However, as data is becoming more and more accessible and as the technologies supporting a mobile and intersecting web of things, is becoming increasingly affordable, I suspect shoppers as well as producers will find an advantage in moving their marketplace towards a more information rich version than today’s.

1. Production line app

Some of the first augmented reality apps we will see for commercial use will probably be in connection with some existing data source online. We are already binding products to social media, reviews and other such user generated content and data sets. This will enable producers and retailers to show rich data information about their products when a person aims a screen connected to the Internet towards the products information tab. They will be able to see if colorance E345234321 contains gluten or if there might be a cheaper, yet exact replica on another shelf in the store.

I think the earliest usage of this technique will be about CSR related information. Production lines and how a specific product has reached the shelf where it is currently being displayed to you as a customer. You will be able to compare two or several different products and see how they individually impact the environment.

As we are too stressed out to search whilst in the store, we should just be able to point and find out. Producers with products connected to the web will find themselves with an advantage over those who has not connected their products to the web.

2. Red alert product

Basically my idea about the red alert product was first born when I couldn’t find a product in a store that I was looking for. The idea is quite simple. A user types in a product in an app. The app shows a location on the map where you can buy this product. If you arrive at a mall, the GPS indicates your closest way to the store. Once in the store, GPS has little use. However, if you make the correct path to the product – isle sign, shelf, and price marker in front of the product glow red, the customer will find it right away.

Now why would you want to do this? Well, once the customer has picked up the product he or she wants, you can suggest other, complimentary products in yellow. You can also suggest a recipe that contains the product and show the location of the other products in the store. Also, you can push offers, if the person has opted in for this.

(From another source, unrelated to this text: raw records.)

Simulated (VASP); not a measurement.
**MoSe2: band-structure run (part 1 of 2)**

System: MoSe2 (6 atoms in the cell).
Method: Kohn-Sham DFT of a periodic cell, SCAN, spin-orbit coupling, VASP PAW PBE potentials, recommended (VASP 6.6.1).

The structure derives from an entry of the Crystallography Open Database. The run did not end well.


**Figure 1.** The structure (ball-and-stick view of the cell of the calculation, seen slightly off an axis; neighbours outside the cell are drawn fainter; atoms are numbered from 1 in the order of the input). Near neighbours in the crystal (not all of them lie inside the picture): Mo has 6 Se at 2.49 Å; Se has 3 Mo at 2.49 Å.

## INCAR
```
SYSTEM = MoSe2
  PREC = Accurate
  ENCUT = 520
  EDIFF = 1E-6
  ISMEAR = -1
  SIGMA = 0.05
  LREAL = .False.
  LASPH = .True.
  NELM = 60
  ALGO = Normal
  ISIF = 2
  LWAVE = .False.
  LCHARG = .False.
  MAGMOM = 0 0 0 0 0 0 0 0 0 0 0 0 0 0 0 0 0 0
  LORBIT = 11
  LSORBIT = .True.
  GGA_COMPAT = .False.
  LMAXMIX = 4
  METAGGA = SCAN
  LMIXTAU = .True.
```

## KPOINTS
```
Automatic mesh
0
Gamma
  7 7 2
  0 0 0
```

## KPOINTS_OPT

I could punch in a recipe for a specific dish and get suggestions for the week. And so on. With augmented reality, we would save time doing it this way. For all of us who don’t want to hang out in grocery stores for hours trying to find out where to find all the things to get for dinner, please create this app.

3. Information rich screens

Why the heck would anyone use augmented reality on a screen? Well, let’s say we move beyond logins. Let’s say we want some things of our websites, our digital display ads outdoors and our indoor TV-ads only be visible for certain individuals. This could be created through augmented reality.

Pick up your phone, point it towards the green area of the TV-screen that displays the offer whilst the ad is running. Take a photo, and show it in the store when you visit next time. Watch a series of TV-ads and collect the photos for a special in store offer.

Better yet. Why should you even have to go to the store at all. When the TV-ad runs, you should be able to point your cellphone towards the screen and order right away, billed through your operator bill. Connecting the mobile to your wallet. This is perhaps the easiest to implement as it only requires you to connect with the screen you’re looking at for the moment. Shouldn’t be that expensive or difficult to do.

Guess that’s it for now. I am sitting here at JFK, and I wanted to spend some time. We’ll see how much blogging I will do when I get back to Stockholm. Think it is time for some neat tutorials. Looking through new releases in Magento e-commerce system that I might want to share some video tutorials on.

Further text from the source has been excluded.